Two particles are located somewhere between a left and right partition 4 inches apart as shown in the diagram below. The probability of each particle being located a distance x from the left partition is given by the following two equations:
$$P_a = 0.5 - \frac{x}{8}$$
$$P_b = \frac{x}{8}$$
What is the probability that particle a will be found to the left of particle b?
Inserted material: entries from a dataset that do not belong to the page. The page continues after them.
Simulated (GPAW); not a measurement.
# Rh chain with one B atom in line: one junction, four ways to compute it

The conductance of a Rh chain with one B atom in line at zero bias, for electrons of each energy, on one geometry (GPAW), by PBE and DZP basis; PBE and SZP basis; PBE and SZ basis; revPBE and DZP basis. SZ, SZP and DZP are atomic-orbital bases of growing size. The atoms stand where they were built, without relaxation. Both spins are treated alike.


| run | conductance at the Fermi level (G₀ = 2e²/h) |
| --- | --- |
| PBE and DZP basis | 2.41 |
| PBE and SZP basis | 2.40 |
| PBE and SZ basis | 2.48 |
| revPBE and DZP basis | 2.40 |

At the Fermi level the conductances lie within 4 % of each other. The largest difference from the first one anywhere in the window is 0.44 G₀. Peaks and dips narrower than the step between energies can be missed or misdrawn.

My attempt uses an approximation method much like finding the area under a graph by the trapezoid method. I divide the 4 inch region between the partitions into n equal widths and sum all the probabilities of particle a being in each region with particle b being to the right. The more divisions there are the more accurate the answer.
Example 1:
$n=4: P = \frac{(7\cdot 15)+(5\cdot 12)+(3\cdot 7)+(1\cdot 0)}{16^2} = .7266$
Eample 2:
For $n=8: P = \frac{(15\cdot 63)+(13\cdot 60)+(11\cdot 55)+(9\cdot 48)(7\cdot 39)+(5\cdot 28)+(3\cdot 15)+(1\cdot 0)}{64^2} = .7861$
As $n$ increases the accuracy increases and will be precise as $n\to \infty$
My question, is there a mathematically more elegant way of caculating this?
So, I think your $P_a, \ P_b$ are the probability density functions of the position of your particles, since each integrates to 1 over the interval $[0, 4]$. I'm also going to assume that positions of the particles are independent. To compute the probability simply evaluate the integral
$$ \int_0^4 \int_0^y \Big(\frac{1}{2} - \frac{x}{8} \Big)\Big(\frac{y}{8}\Big) \ dx \ dy = 4 \Big(\frac{1}{3} - \frac{1}{8}\Big) \approx 0.8333. $$